You do not want the intake leaking fuel spider eating pain in the balls these trucks represent


I never had that leak but I owned a 1997 K1500 and I am very easy on my vehicles. Given that list of crap that needed fixing.

2 transmissions
1 radiator
1 water pump
2 thermostats
2 serpentine belts
1 set of belt pulleys
1 brake booster
1 rear U joint
1 set of crappy plastic intake gaskets
2 a/c compressors
I ignition switch
1 fuel pump
1 interior door handle assembly
1 rear brake light circuit board
1 power steering pump

To put into perspective, I repaired less stuff on my Land Rover than the Chevy. I both got rid of them at the same 160,000 miles.

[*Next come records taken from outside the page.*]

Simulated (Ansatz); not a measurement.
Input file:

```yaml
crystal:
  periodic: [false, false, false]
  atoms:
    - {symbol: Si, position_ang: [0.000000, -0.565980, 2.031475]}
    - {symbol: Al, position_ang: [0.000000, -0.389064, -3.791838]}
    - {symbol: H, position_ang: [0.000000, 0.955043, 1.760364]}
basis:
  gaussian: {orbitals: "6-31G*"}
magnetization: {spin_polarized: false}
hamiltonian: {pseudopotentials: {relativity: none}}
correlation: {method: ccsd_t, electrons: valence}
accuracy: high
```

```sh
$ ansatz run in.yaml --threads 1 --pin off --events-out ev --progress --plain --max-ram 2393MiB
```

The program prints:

I have a 96 with the 350 Vortec. I have had to replace pretty much every thing on this list, with the exception of the transmission, ac compressor, and belt pulleys. The

other stuff is fairly inexpensive (if you fix it yourself) and common to replace at 100-150K miles. With that being said mine has almost 300,000 miles on it, and the repair

costs are fairly insignificant when spread over 19 years. I know the 700R4 isn't really anything to right home about, but I never had to replace one. However, I don't do very

much towing, though, and that might be the difference between replacing two transmissions. That could be a deal breaker if you plan to do a lot of towing.